The poster boy on a mailer sent out last week by group supporting the referendum for a new library in Brookfield actually opposes the referendum. The Vote Yes mailer, sent by the political action committee Residents Championing Our New Library, featured freelance videographer Bryce Conlan working on his laptop computer while sitting on boxes in a hallway by the bathrooms near the stairway in current library.

The photo is meant to show how cramped the current library is and how difficult it is to find quiet space to work. The photo of Conlan was taken on Wednesday, Aug. 19, 2015 by Brookfield Public Library Director Kimberly Coughran. 

At that time, Conlan gave Coughran verbal permission to use the photo in public information sessions. Conlan, who this past summer created a website opposing the referendum for a new library, said that he was surprised to see the photo of him featured on a Vote Yes mailer, even though a smaller version of the same photo had been used, along with other photos, in a previous Vote Yes mailer.

“The truth is I wasn’t upset about it one way or another,” Conlan said. “I’m not mad about it. I don’t have a strong feeling. They took the photo, they used the photo. It doesn’t really bother me, but I was certainly surprised to see that it was being featured and sent to everybody in Brookfield.”

Conlan said that while he did give Coughran permission to use the photo of him, he thought the photo would be used for internal purposes.

“I certainly wasn’t expected to be featured in that way,” Conlan said. “I was very much led to believe that it was going to be used for internal, you know, documenting purposes, not that it was going to be outside or in the community.”

But Coughran said she told Conlan the photo could be used in public information efforts.

The day the mailer hit mailboxes, including his, Conlan, who has lived in Brookfield for three years, took to the Brookfield Connections Facebook page with a self-produced video expressing his surprise that his photo was used and stating that he opposed the referendum. 

He explained that while he doesn’t think the current library is perfect he doesn’t believe a new library is needed.

In his video, Conlan said the library was not crowded when he moved to the hallway and sat on the boxes. He said he moved out of the normal seating areas because he needed to make some phone calls and didn’t want to disturb other patrons. 

He stated that the library was not crowded and that it was late in the morning. However, Coughran produced a thumbprint showing that the photo was taken at 2:50 p.m., the busiest time of the day at the library, according to Coughran.

In a telephone interview with the Landmark, Conlan conceded that he may have been mistaken about the time that the photo was taken.

“It’s entirely possible that it was taken a few hours later,” Conlan said. 

Conlan still maintained that the library was not busy when he moved out into the hallway.

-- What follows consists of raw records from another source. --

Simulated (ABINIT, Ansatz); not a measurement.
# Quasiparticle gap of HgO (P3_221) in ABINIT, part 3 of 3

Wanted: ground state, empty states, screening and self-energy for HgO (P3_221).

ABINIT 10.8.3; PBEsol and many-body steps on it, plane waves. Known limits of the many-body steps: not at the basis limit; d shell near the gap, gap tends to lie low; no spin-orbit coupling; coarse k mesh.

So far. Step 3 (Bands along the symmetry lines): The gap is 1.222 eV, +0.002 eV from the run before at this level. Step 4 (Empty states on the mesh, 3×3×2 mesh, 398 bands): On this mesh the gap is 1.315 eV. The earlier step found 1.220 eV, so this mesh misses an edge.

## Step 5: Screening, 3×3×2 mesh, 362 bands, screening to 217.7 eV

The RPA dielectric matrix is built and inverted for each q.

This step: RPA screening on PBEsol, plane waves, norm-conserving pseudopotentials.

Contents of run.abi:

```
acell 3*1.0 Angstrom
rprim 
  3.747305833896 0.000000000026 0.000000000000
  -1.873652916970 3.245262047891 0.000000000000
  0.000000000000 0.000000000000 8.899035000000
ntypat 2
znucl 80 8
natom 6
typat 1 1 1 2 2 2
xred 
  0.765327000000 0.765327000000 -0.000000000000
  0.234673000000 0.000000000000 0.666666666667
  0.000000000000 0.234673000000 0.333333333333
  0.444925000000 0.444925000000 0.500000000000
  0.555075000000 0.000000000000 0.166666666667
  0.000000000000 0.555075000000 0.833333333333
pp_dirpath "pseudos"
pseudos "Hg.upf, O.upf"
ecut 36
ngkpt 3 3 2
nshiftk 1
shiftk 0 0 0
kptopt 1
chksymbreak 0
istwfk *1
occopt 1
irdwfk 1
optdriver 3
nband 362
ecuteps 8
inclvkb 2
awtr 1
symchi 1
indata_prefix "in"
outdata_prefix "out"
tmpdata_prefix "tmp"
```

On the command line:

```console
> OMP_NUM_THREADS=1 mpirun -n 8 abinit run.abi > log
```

“To my best recollection the library was not busy that day,” Conlan said.

Coughran disagrees.

“Despite his current effort, Mr. Conlan demonstrated for all of Brookfield the lengths that people will go in order go find quiet in the library,” Coughran wrote in an email to the Landmark.

Conlan says that he doesn’t believe the supporters of the referendum have made the case that the proposed library is needed and worth the money it will cost to build.

“I’m not opposed to a new library, I’m just opposed to the new library that is on the table right now,” Conlan. “I’m having a very hard time understanding how a building that was built in [1986] is already antiquated.”

The co-chairs of the Vote Yes campaign said they didn’t know that Conlan opposed the referendum and had created a website opposing the referendum when they decided to use the photo of him in their mailer.

“We did not know that he had the website and all of that,” said Jeanne McTeague, co-chair of Residents Championing Our New Library. “If I had known that he had a website and was advocating no I would not have poked the nest. I’m sorry he was offended by its use.”

But McTeague says the photo illustrates why a new library building is needed.

“It wasn’t about Bryce,” McTeague said. “It sort of epitomized a space problem because there aren’t any quiet reading rooms or study rooms in the library, so he’s not the only person that has gone into that hallway. He was the one that cozied up a little bit more than most, to have a moment for some quiet space.”

The referendum on the Nov. 8 ballot asks voters to approve issuing $10.3 million in bonds to build a new, larger library across Lincoln Avenue from the current building. The new library is expected to cost about $14.5 million, but the library has saved about $4 million and would put it toward the new library if the referendum is approved.

If the referendum is approved, the owner of a home worth $200,000 would pay approximately $137 in additional property taxes while the owner of home worth $300,000 would play approximately $200 in additional taxes.

Conlan created a Vote No website in early summer and offered to sell Vote No yard signs, but after a friend told him it could look as if he could be profiting from the sale of signs, he made no effort to promote his website. No Vote No signs were sold, Conlan said.

“I believe that I just shared it with a handful of people in the community that I know and that are also opposed to the library and never shared it after that so yes it’s up, it’s out there, but didn’t promote it never actively sought to get people through to it,” Conlan said. “It was pointed out to me by a close friend that it looked a lot of profiteering and that’s just not my M.O., so I never did anything with the web site. I didn’t want it to be misconstrued.”

The Vote Yes campaign had distributed about 225 yard signs as of last week and has sent out three mailers with one more to come this week. McTeague said that the Vote Yes campaign would spend about $12,000 on the campaign. All the contributions to the Vote Yes campaign have come from the Friends of the Brookfield Library according to the latest state records. 

The campaign paid $750 to Motion Source Productions, a LaGrange-based video production company owned in part by Brookfield resident John Scaletta, for a video that it is distributing on social media and its website.

Scaletta supports the referendum even though it will cost him a substantial amount of money, because he owns five properties in Brookfield.

“I think this is something we can do in Brookfield that can serve every single age group in the community,” Scaletta said. “We want to move Brookfield forward.”

Conlan’s Facebook video generated more than 50 responses including some harsh comments from opponents of the referendum directed toward supporters of the referendum. 

Conlan said that he was disappointed in the tone of the discussion.

“I’m actually a little bit distressed by it,” Conlan said. “I’m a big fan of public discourse. I believe that’s how things get done, by sharing opinions and listening to people with an open mind who oppose your positions. 

“I was up late last night sending messages to a lot of the people who were being harassed, for lack of a better word, just apologizing. This was not my intent; this was not what I was hoping would happen. I’m a little upset at how it went.”